Govt eyes tobacco industry transformation under NDS2

Michael Tome

Business Reporter

GOVERNMENT says National Development Strategy will accelerate the transformation of Zimbabwe’s tobacco industry by prioritising value addition, domestic financing and downstream processing, as the country seeks to retain more economic value from the crop.

Under NDS2, authorities seek to implement the Tobacco Value-Chain Transformation Plan, which targets increased output and higher economic returns through expanded local processing, including cut-rag, cigarette manufacturing and nicotine extraction.

According to the Government, the key focus of the strategy is to raise the share of domestically financed tobacco production, reducing reliance on foreign funding arrangements and export of raw leaf.

This shift will allow Zimbabwe to move from low-margin exports to higher realisations through value-added tobacco products.

The thrust is to reduce dependence on raw tobacco exports and move up the value chain, in line with Vision 2030, which aligns with broader aspirations of transitioning from exporting raw materials to producing finished, high-value goods.

Investment initiatives under the Tobacco Special Economic Zone are expected to play a central role, with plans to establish nicotine extraction plants that convert tobacco waste into nicotine products and organic fertilisers.

These projects are projected to lift value addition in the sector from about two percent to more than 30 percent.

In addition, existing tobacco processing facilities will be upgraded to enhance domestic production of value-added tobacco products and finished cigarettes, marking a significant milestone in the country’s industrial transformation and economic development.

The renewed investment momentum across tobacco value chains shows the impact of pro-business reforms and policy stance.

NDS2-backed investments in state-of-the-art cigarette manufacturing plants are also expected to create new employment opportunities in processing, packaging, logistics and engineering, contributing to broader economic growth.

“The NDS2 Tobacco Value-Chain Transformation Plan targets increasing both the output and economic value of the crop through value-added local processing.

“Investment in tobacco value addition aligns with Vision 2030 aspirations of transitioning from exporting raw materials to producing value-added goods, transforming Zimbabwe’s potential in tobacco manufacturing and positioning the country as an exporter of high-value finished products,” says the novel five-year economic blueprint.

The Tobacco Value-Chain Transformation Plan builds on a strong production base as Zimbabwe recorded a bumper 355 million kilogrammes of tobacco in 2025, valued at about US$1,2 billion, consolidating its position as the world’s sixth-largest tobacco producer.

Minister of Lands, Agriculture, Fisheries, Water and Rural Development Dr Anxious Masuka, is on record saying the Government’s objective is to transform the local tobacco industry and contribute immensely towards the vision of becoming a diversified, empowered and prosperous economy.

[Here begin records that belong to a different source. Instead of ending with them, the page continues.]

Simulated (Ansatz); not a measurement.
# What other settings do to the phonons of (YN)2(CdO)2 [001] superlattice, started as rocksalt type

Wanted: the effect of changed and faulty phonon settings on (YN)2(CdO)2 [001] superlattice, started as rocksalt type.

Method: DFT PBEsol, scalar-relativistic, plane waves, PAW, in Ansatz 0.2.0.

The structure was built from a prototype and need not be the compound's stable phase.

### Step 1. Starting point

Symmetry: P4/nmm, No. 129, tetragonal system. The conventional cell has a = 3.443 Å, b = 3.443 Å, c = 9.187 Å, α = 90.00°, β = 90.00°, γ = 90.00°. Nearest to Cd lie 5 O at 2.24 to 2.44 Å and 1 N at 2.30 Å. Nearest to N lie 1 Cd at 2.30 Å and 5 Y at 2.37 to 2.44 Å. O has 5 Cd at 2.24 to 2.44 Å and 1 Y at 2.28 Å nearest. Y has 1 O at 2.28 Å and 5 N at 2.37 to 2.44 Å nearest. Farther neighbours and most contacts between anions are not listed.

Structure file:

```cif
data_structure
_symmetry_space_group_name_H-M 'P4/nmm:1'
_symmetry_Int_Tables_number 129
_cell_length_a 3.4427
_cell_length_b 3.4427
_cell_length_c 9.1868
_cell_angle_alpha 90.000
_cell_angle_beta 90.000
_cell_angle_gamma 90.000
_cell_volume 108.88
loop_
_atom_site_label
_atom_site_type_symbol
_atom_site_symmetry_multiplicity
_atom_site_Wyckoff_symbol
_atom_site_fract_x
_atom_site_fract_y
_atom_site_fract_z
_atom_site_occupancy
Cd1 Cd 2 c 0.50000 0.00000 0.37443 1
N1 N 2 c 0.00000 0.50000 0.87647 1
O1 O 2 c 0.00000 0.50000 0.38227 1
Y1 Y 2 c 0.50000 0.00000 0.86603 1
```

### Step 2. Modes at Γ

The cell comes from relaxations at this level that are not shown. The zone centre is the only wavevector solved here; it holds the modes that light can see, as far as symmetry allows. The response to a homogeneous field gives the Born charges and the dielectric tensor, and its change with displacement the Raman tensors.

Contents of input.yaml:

“Tobacco value chain transformation strategy is a bold and radical transformative plan; it is meant to capture some of the value that we should be getting while producing more because the market for Zimbabwean tobacco is there,” said Minister Masuka.

Tobacco remains a cornerstone of the economy, accounting for more than 25 percent of foreign currency earnings.

Benefiting from an organised marketing system, the crop holds a strategic position due to its contribution to gross domestic product and export receipts.

Since the land reform programme of 2000, tobacco production has expanded beyond large-scale commercial farms, with indigenous farmers now playing a central role.

The Government estimates that more than three million people derive their livelihoods directly or indirectly from the tobacco industry.

With NDS2 placing value addition at the centre of policy, authorities believe the sector can shift from volume-driven growth to higher-value industrial output, positioning Zimbabwe as an exporter of finished tobacco products rather than raw leaf.